Sunday 16 December 2012

Cheater Cheater – 22/6/11



~ I would prefer even to fail with honor than to win by cheating ~
Sophocles

What has happened to the trust and honor in marriage? Why is it that every time I turn around, I hear of another story of a cheating husband or wife. It blows me away that there are so many people that do not have the balls, so to speak, to be honest and to work for something as important as a life time commitment. It is even more disturbing that there are so many people out there willing to hurt another person so deeply. What is wrong with these people?
I am very aware of the enormity of a cheating spouse because I have lived it. I have felt the impact on my life and how it has changed me. I am lucky as I was able to embrace the pain I endured and used it to better my life but I am not the norm. I met a woman today, a professional piercer, and we had a great chat while she caused me large amounts of pain. Her husband was screwing a 19 year old, 12 years his junior. What a nice surprise from the man she loved! This woman was also working to better her life and take a positive lesson from the experience. I think there was a bit of spite there. I recognized it because I work well with spite too. 
I am learning through others how devastating betrayal can be. I have watched a friend struggle to trust and love again, questioning her own worth because her ex-husband robbed her of her self-esteem. I saw another friend pour her heart and soul into her work, neglecting any social life she had. I have seen women use their body as a way to get attention because they can, because and they crave attention. It may not be the right kind of attention but for a brief time they feel needed, wanted, even loved.
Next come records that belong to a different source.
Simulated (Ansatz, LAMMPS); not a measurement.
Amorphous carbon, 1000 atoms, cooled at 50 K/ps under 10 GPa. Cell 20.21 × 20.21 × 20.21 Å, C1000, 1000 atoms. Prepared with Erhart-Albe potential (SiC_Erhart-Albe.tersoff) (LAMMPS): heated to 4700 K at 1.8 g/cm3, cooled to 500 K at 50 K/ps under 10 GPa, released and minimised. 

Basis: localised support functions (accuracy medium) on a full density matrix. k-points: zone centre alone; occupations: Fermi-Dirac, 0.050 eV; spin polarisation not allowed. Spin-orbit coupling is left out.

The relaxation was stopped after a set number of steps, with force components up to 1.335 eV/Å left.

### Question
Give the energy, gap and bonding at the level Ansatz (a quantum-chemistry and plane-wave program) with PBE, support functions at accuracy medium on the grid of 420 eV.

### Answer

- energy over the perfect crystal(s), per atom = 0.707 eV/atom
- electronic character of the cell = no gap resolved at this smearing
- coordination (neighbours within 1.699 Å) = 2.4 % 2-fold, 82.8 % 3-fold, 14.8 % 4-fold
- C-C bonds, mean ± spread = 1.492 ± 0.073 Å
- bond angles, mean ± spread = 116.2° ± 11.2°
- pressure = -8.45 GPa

I have also seen depression and anxiety take over. I have seen hurt in the eyes of even the strongest women. I have seen women completely devaluate themselves and pour their heart and soul into men that are likely to harm them again. They do not think they are valuable enough to be loved by a real man. I have heard that the trauma of betrayal effects men in similar ways. The pain of infidelity knows no limits. It is a cut equally deep to all those who have to suffer through the hurt.
Love can be cruel when one half of a couple stops loving. I think there is a special place in hell for those who determine it is their right to rip a person apart from the inside. I think there is a stigma and an embarrassment that goes along with an affair in the mind of the person cheated on. Some people think their spouse's inability to be honorable reflects on how desirable they are as a lover and friend. They think it somehow lowers their worth. I think this is crap, plain and simple. The only embarrassment should be felt by the offending party as they are looked down upon by former friends and family and eaten up inside because it is their own worth that is meaningless. 
The consensus seems to be, however, that the worst part is being lonely and coming home to an empty bed, having nobody to tell you that they love you, no one to be  a friend, to comfort you and hold you when you need it the most. The hardest part is, the one who hurt you is the one you would have turned to when you were hurting in the past. They provided comfort and safety, then ripped away any bit of security you may have had. Lonely is a bitch, but lonely can be beaten. Lonely can only win if you allow it to!
To all women (and men)out there who have suffered the betrayal of a loved one, no matter what walk of life, it is time to take back the rights that the insignificant loser tried to take from you. Nobody has the right to lower your self-esteem or remove your feelings of self worth. No one has the right to make you feel less than you are. There are good, honorable people out there and feeling lonely will not last forever. Learn to enjoy your own company, learn to be your own best friend, and invest in yourself. It is the best investment you will ever make!